Women have always been a part of India’s public life busying themselves in the market or the fields. But in 19th century Britain women in the city were seen as sources of pleasure and danger. Nineteenth century Britain saw the rise women’s movement when the changing the industrial age believed a woman in public was to be a prostitute.
Now modern Bollywood has thrown that idea on its head. Not only are women again on centre stage, it seems dancing scenes are mini fashion show, a virtual mobile fashion catalogue, to titillate a female customer .
Lets back track to 19th century England again. Britain hungered of visual experiences, in the form of exotica bought from the Empire. For chromophobe Britain the bustle and colour proof of Eastern barbarity and decadence writes Ranjani Mazumdar in Women and the city: Fashion, Desire and Dance in Bombay Cinema)
This idea carried over to Colonial India and revealed striking difference of viewpoint!
Officers began to fear their men would go ‘native’, lured by seductive Indian girls. This image was perhaps enhanced by men like ‘Hindu George’, who wrote back inviting men to India to catch a wife. (Hindu George waxed lyrically of ladies in wet saris bathing in the river described the ancient equivalent of a wet T-shirt contest.)
Unsurprisingly, gender became a flash point of nationalism and colonialism. Western materiality contrasted Eastern spirituality: Outer versus inner. The fluid Bazaars were contrasted with the stable forms of western displays of wealth.
Now fast forward to Independent India: Scholars have often mapped Indian women’s sexuality, and especially her imagined purity, against the Westernised licentious and public women of say Hollywood.. Of course there are many examples of characters in affairs. For example, In Dev Anand’s The Guide, a dancer loves the hero but will not marry him, and in Satyajit Ray’s Nayak the hero discovers the budding actress he is with is married.
From the 1950’s, Bombay films contrasted the chaste homely heroine with the dancing hyper sexualised vamp. The vamp of unrestrained westernised license is found in night clubs and cabarets and given to vices unknown to the Indian woman.

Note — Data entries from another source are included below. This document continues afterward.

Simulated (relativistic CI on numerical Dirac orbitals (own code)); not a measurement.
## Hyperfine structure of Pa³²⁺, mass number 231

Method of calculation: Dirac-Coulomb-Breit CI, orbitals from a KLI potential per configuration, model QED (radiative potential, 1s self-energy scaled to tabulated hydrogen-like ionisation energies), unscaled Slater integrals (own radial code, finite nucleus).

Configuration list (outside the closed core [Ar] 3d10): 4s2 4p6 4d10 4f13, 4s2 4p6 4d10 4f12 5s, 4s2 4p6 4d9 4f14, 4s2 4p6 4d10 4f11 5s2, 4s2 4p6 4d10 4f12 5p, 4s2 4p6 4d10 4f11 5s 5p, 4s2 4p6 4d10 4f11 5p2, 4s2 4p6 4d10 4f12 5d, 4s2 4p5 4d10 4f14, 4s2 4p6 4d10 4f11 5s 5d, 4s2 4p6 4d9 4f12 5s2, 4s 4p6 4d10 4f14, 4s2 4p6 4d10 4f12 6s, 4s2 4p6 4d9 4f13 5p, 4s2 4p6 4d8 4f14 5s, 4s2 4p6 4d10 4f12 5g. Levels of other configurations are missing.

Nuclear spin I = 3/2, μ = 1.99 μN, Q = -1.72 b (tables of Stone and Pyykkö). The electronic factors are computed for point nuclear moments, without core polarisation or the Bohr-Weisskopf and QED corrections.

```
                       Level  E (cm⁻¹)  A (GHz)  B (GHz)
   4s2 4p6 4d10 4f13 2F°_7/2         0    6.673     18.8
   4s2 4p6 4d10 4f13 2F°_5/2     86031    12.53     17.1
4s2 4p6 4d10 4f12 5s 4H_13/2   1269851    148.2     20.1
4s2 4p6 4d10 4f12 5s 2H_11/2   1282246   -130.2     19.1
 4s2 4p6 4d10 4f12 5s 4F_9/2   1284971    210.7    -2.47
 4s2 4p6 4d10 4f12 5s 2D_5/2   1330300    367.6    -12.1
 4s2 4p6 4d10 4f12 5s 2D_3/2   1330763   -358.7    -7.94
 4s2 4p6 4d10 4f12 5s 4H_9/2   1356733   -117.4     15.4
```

Of course, no homely heroine ever provocatively dance at a night club with its gangsters, gambling and sex! Then in the 1990’s with the imperative of global fashion and commerce the dichotomy disappears. The heroine begins to dance with public displays of desire.
Dances are no longer performed in morally coded spaces of night clubs, observes Ranjani Mazumdar. They are relocated throughout the cities of a globalised world. Romantic desire is no longer coded to places of ill repute.
Mazumdar’s example is the the drunken heroine from DivaleDulhania Le Jayenge ( We Will take the bride away), who transitions from fantasizing of a red dress in a Swiss shop , then to different locations and counties.
It seems that the introduction of cable TV, hollywood soap operas and their Indian equivalents have turned movies into window shopping gestures of performance that eroticise women’s fashion.
Film sequences seem to mimic the music video, as the new display windows of a consumerist society. They are the video equivalent of the turn century America catalogues from Sears, Roebuck and company that movie markets from shop to home embedded a world of entertainment and fantasy (Alexandra Keller , Disseminations of Modernity: Representation and consumer desire in early mail order catalogue in Leo Carney, Vanessa Schwartz (eds) Cinema and the inventor of modern life, Berkley, London., 1995).
They were designed to sustain desire of female audience. Now Indian song routines do the same, combining travel, fashion photography and the rhythm of a mini fashion show.
With the monuments of other cities offer markers in a global backdrop different changes of clothes of the heroine in the dance routine, Bollywood creates a utopian world that glide across different landscapes.
Globalisation and technology have changed Indian cinema. Formerly the audience travelled the narrative interspersed with dance sequences , but now the speed of change throw a character from Indian village to the Eiffel Tower with no explanation of how the characters arrived there. We are thrown under the spell of a visually fluid unmeasured experience, drifting through a world of consumption.
A jumble of images in the dance sequences go beyond the possible and bring the world to the Indian audience.
The researcher Anne Friedberg (Window shopping: Cinema and the post modern, 1993) compares the cinematic experience to the 19th century British fascination with exotica. Just as Britain was fascinated by its empire, Bollywood brings the world to India.
But most directors are men, occasionally blamed in the press for Bollywood’s incredibly shrinking sari. Have we bought women under the panoramic gaze and gendered control of public space? The village market is more free than the expectations of a director who brings his heroine, flittering from one outfit to another the ‘phantasmagoria of Indian modernity,’ as Ranjani Mazumdar called it, fills India with the same hunger for visual experience as 19th century Britain.
Commodity and fashion, are juxtaposed with globalisation and spectacular travel. Sexualised dancing, once, coded for the vamp, now appeals to youth. It seems Indian cinema becoming a mini fashion show, a virtual mobile fashion catalogue, to titillate a female customer.
The speed of sweeping contradictory generalisations, gives a false and glamorous view of the outside world seems to target many different women at once. It reinforce the hierarchy of the middle class family while challenging India’s patriarchal assumptions.
Is the unleashed frenetic energy of Mumbai’s cinema sustainable? Capitalism does not want you to remain satisfied for long lest you don’t buy the latest model gadget.
I realise people want to escape. But, could the production of a life style myth do more harm than good in a country of vast inequalities?
How can rural people who were once stratifies by tranquillity of the village remain unaffected by the glossy consumerism advertised on the Bollywood screen?